You hear it all over Waco: Robert never put a foot wrong. He accommodated everyone. In October 2010 one of his key receivers, Josh Gordon, was arrested for misdemeanor marijuana possession. The charge was dropped and Gordon played out the season, but last July he was suspended indefinitely for violating team rules. Griffin, with teammates Terrance Ganaway and Elliot Coffey, visited Baylor president Ken Starr in his office and argued for mercy—if only to allow Gordon to remain a student. "We felt that, as a Christian school, we [should] not be like everyone else and ship these guys off when they encounter adversity," Griffin says. "Because Jesus never gave up on anybody."
Starr was impressed. "I'm just proud of 'em," he says. Still, Gordon was off the team. He transferred to Utah last August—one of Griffin's few losses. He made a habit last season of engineering unlikely wins, none more thrilling than his 479-yard dissection of No. 5 Oklahoma. On a gorgeous November night in Waco, Griffin rolled left, the game tied at 38 and Baylor's alltime record against the Sooners 0--20. He saw Terrance Williams in the deep right corner of the end zone, cocked and threw a 34-yard dart with eight seconds left.
When Baylor recovered its own squib kickoff, Griffin took—thank you, Lord—a knee to end it. Then he disappeared. You saw him only a few seconds before a flood of ecstatics swallowed Baylor's necessary man, the embodiment of all the place wants to be.
Something's wrong. The Bears, who reeled off 17 straight wins to start the season, look tentative and soft for the second straight game. They're being bullied by shorter, tougher, Mizzou, part of a pattern that will play out over the next month, dropping Baylor to No. 13 in the latest poll. "We need guys to just step up, almost man up," forward Quincy Acy says after the game. "We got tough dudes, but sometimes when we get in the game we kind of ... shy away."
Four and half minutes in, as the buzz begins to fade in the Ferrell Center, Starr, chewing a wad of gum, stands during a timeout and hurries off. He returns 30 seconds later with four water bottles, passing them to anyone who wants one.
Starr took charge at Baylor in June 2010, and he's enjoying what associate history professor Thomas Kidd calls "one of the longest honeymoons ever seen." Tireless and blessed with, as Starr himself puts it, "a gift of encouragement," he has won over almost everyone he has met on campus and off, no matter where they stand politically. That's no small feat when you consider that folks still refer to him as "that Ken Starr," the one who in the 1990s became an indelible figure in the nation's culture wars, investigating President Bill Clinton to the point of impeachment.
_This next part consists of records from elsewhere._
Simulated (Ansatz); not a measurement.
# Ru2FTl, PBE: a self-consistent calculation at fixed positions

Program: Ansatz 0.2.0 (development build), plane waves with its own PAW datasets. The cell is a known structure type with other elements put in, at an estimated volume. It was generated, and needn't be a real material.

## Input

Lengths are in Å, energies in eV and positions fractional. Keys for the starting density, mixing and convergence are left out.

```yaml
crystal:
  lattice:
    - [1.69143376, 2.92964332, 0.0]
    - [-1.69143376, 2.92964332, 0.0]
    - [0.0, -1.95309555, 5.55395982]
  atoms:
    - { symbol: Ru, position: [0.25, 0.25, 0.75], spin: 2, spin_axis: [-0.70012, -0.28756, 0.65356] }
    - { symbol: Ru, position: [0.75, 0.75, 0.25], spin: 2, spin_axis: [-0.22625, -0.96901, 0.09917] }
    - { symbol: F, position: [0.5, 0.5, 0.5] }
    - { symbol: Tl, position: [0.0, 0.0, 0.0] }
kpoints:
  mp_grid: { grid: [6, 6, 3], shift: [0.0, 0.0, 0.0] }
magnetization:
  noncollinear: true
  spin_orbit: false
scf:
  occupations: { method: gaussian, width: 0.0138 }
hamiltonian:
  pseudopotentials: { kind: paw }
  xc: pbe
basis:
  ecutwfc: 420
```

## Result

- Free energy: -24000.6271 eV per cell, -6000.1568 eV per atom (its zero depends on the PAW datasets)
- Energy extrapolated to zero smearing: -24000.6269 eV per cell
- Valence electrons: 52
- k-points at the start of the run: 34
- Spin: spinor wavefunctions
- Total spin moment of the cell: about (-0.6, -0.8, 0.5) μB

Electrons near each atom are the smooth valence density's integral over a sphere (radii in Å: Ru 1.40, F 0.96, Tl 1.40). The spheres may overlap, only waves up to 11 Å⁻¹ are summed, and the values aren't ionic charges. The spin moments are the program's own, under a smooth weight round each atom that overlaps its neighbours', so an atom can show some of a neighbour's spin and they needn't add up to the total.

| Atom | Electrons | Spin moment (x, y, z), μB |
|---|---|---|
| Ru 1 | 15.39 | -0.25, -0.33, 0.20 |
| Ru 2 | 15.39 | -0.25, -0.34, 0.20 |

"I thought about that division—in Texas there's strong Republican ties and strong Democratic ties—and thought, Boy, we don't need a president who's going to frame the conflict out there," says Drayton McLane, the former Astros owner who served for two years as chairman of Baylor's board of regents. "But someone who knew him said, 'Don't make your mind up until you meet him.' And I haven't thought of it again once."
Still, when Starr puts on a gold BU baseball cap and leads the Baylor Line onto the home field each football Saturday, Baylor's ghosts meet their match. One glance at the man, after all, conjures a host of images: Clinton wagging his finger; Monica Lewinsky and the blue dress; former attorney general Janet Reno, whose two most controversial acts in office were expanding Starr's authority as independent counsel in the Whitewater investigation, and authorizing the final assault on the Branch Davidian compound at Mount Carmel in 1993. Shortly after, a fire consumed the building, killing at least 80, including Koresh.
At 65, Starr seems burdened by none of this. He has perfected a manner "so syrupy, grandfatherly sweet," says women's basketball coach Kim Mulkey, that it feels unseemly to wonder what's sincere and what's not. Starr will giggle and say disarming things like, "Football coaches are important. Basketball coaches are important. You can always go get a college president!" No Inspector Javert has ever been more pleasant.
Then again, such equanimity may be possible precisely because Starr's toughness is assumed; the former federal judge and solicitor general has argued 36 times before the U.S. Supreme Court and rocked a presidency. In other words, he was the perfect man to champion Baylor's cause when the Big 12 verged on collapse—a danger that, in Waco anyway, felt like, "a threat to Baylor in totality," Teaff says.